Tuesday, October 28, 2014

Small talk vs. large talk

Autumn at Union College
This  past weekend I was sitting in my son's college dorm room (we were up for our first Family Weekend) when I heard two of his friends pass one another in the hall: "How was it?" "Awesome!" "That's great, dude!" Their tones of voice conveyed that they knew exactly what they were talking about, even though I hadn't a clue. Sounded like a casual conversation between buddies. But it was really a classic example of the glue of private conversation. And it is pretty much the only type of speech that is not public speaking.

Two weekends ago I was giving a talk to Fulbright scholars from abroad who are here in the U.S. for graduate and post-graduate research, teaching, and study. My focus was on public speaking and presenting. The sponsors of the event were concerned that I was spending too little time on "interpersonal communications;" they felt their visiting scholars might be having some cross-cultural communications problems with fellow students and faculty. Of course I had planned to cover this in my session. "Interpersonal communications" was, in fact, one of the bullet points on slide #2. But it was under the heading "Public Speaking" so I guess that threw them off. I am not a fan of PowerPoint, so only essential topics (and a few choice graphics) go up on my slides. And interpersonal communications was definitely on the agenda.

But I saw their point. Most people do not think of quick chats in a professor's office or study group meetings in the food court as public speaking. But they are! So are those quick exchanges with co-workers on your way to a meeting or conference calls with your best client.

Anytime you are not engaged in private conversation you are speaking publicly. You are representing whatever business/party/ethnic group/nationality you bring to the table. Be aware of that. Unless you are connected through kinship, or well-established bonds of trust (which can form relatively quickly when you are all in the same boat, as in a first year dorm), your words matter. Organized thought matters. Articulation and clarity of speech matters. People will judge you on what you say and how you say it. Even in--or maybe especially in--those small group and one-on-one encounters. So do not take these exchanges as casually as two good friends meeting in a dorm hall. Unless you know someone well enough to engage in the relationship-maintaining communication often derided as "small talk"--where non-verbals are so strong the words almost do not matter--you are speaking publicly. Breathe. Think. And speak accordingly.

Tuesday, October 21, 2014

Just calm down

Francisco Goya's "Folly of Fear," National Gallery of Art
I grew up in Northeastern Ohio (in fact went to the same high school as Amber Vinson) and now live in Arlington Virginia, not far from the Pentagon. So I was closely following news reports of events as they unfolded this past week. I was not in any danger, and I was amazed how many people felt they were. This brought to mind a statement I often make to my clients and students: you can't listen when you're in panic mode.

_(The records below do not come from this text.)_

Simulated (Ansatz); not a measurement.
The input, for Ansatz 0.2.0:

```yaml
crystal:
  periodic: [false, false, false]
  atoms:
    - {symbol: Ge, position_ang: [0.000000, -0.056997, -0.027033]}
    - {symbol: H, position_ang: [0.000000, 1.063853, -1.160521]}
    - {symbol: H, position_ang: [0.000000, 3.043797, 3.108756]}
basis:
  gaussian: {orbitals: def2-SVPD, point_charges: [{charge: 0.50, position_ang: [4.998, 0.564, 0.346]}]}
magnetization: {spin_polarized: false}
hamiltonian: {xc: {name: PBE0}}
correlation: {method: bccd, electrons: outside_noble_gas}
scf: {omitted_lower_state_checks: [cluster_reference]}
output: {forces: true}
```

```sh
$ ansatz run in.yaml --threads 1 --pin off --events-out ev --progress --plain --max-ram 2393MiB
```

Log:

When I say this to them in a training session I am referring to situations when they are "put on the spot" in a meeting or during Q & A following a speech. You know that feeling--when all of a sudden your adrenaline kicks in, your palms sweat, your face flushes and your words stick in your throat. Not only are you rendered inarticulate,  you become functionally hard-of-hearing as well. Fear is a powerful blocker of both incoming and outgoing messages!

All the chatter about Ebola this past week reminded me of that state, that inability to listen because we are in too much of a panic mode to focus on what anyone is really saying. The truth of the matter is, of course, that Americans still have a far greater chance of dying from the flu this season than from Ebola, but that truth was hard to hear. It was being drowned out by the irresponsible media outlets who thrive on manufactured crises to increase their viewership/readership. And once people started to panic, they couldn't hear the voices of reason assuring them those "news" reports were bogus. Because when you stop breathing you stop listening. Think about it: have you ever really heard what someone is saying while holding your breath? I doubt it. You tense up in anticipation of BIG news (good or bad). You enter into a physiological state of altered awareness. Sometimes you hear part of the message, but not all of it, and not with all its nuance. You have doubtless noticed this when you try to deliver a message to someone who is in anticipatory panic mode. Your listener never hears the whole of what you have to say.

Yesterday's news about the quarantine in Dallas should have laid much of this fear to rest. But you know the fear-mongers will be back with another chapter. We must remember that they perform the same function as our inner voices of fear. They both stop us in our tracks when we panic. And they keep us from moving forward. Don't let that happen. Be clear-headed. Listen to what is really being said. See what is really there. And for all of our sakes--breathe!

Wednesday, October 1, 2014

Trust issues

One of my clients occupies a senior management position, is an expert in her field, and really knows her stuff. But she confided in me that she had trouble answering questions in meetings with her peers and those at the top of her organization.

She is not alone. Many people have difficulty when put "on the spot" around the conference table or in the boardroom. I call it the "hot seat effect" and it is one of the manifestations of being trapped in the Speaker's Bubble (see my explanation of that peculiar place here). I work with clients to climb out of that trap by practicing breathing to stay centered and focused. The insidious thing about the hot seat, though, is how unexpectedly you find yourself on it. You're not standing under lights at a podium in front of a group of thousands, for heaven's sake; you're doing something fairly routine. Sitting in a chair. Having a meeting. But when the stakes are high (i.e. Very Important People listening to your every word), the heat is on.

The way to turn it off is to slow your heart rate by breathing fully and deeply. By doing so, you re-energize while you decrease your level of nervousness. The added bonus is that you regain your focus, and with it, your confident posture and vocal tone. You have the tools to climb the mountain.

My client, however, was worried that, though she could regain her composure, she had lost her way. Her destination seemed oddly distant on her mental map. She "went off on a tangent" while answering questions. She did give definite answers, eventually. But she feared her roundabout way of arriving at them would diminish her in others' eyes. Her misgivings were well-founded: confusing or long-winded answers can make those around you question your authority.

I have worked with her for a while now, and knew exactly what the trouble was. I prescribed a simple mental shift: she needs to trust herself. Trust her knowledge. Trust her clear, simple answer. Because the people she is speaking to trust her. They regard her as the expert in her field. So her desire to explain her answers, to make a strong case for them, is simply unnecessary. Her straightforward opinion is all that is needed. I reiterated: "Trust yourself. Your peers respect your judgement, your expert opinion, your guidance. If they need you to back up your pronouncements, they will ask. . . "  But I doubt it. When she trusts herself and gives a clear answer, they will be more than satisfied.

Trust yourself: simple to say; hard to do. Get started!